We can use LocalPathExpander
to find these left camera video files and
extract the subject ID, the session start time (formatted as yyyy-mm-dd
), and a session number (001
for
both files shown).
source_data_spec = {
"IBL_video": {
"base_directory": "/steinmetzlab/",
"file_path": "Subjects/{subject_id}/{session_start_time:%Y-%m-%d}/{session_id}/raw_video_data/_iblrig_leftCamera.raw.{}.mp4"
}
}
path_expander = LocalPathExpander()
metadata_list = path_expander.expand_paths(source_data_spec)
The metadata_list
now contains the information extracted for each matching file found by
LocalPathExpander
. The information for the first file is shown below.
{
"source_data": {
"IBL_video": {
"file_path": "/steinmetzlab/Subjects/NR_0017/2022-03-22/001/raw_video_data/_iblrig_leftCamera.raw.6252a2f0-c10f-4e49-b085-75749ba29c35.mp4"
}
},
"metadata": {
"NWBFile": {
"session_id": "001",
"session_start_time": datetime.datetime(2022, 3, 22, 0, 0)
},
"Subject": {
"subject_id": "NR_0017"
}
}
}
If you would like to experiment locally with LocalPathExpander
, we
provide a helper method in neuroconv.tools.testing
that partially
replicates the directory structure of the IBL data with dummy files on your machine.

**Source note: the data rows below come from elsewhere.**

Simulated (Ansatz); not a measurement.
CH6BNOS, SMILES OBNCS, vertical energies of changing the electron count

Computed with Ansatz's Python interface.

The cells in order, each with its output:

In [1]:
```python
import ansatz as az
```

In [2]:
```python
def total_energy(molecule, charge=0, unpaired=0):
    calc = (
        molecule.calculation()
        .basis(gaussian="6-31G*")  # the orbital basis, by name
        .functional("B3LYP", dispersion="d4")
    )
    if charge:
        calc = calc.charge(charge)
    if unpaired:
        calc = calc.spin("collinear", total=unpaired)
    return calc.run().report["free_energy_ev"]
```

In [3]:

from neuroconv.tools.testing import generate_path_expander_demo_ibl
generate_path_expander_demo_ibl(folder_path="path/to/generate/dummy/files")
Non-local Path Expansion#
Note that LocalPathExpander
expands file paths locally, so it can only
expand file paths that are on the same system as the code. Other types of path expanders could be implemented to
support different platforms, such as Google Drive, Dropbox, or S3. These tools have not yet been developed, but would
extend from the AbstractPathExpander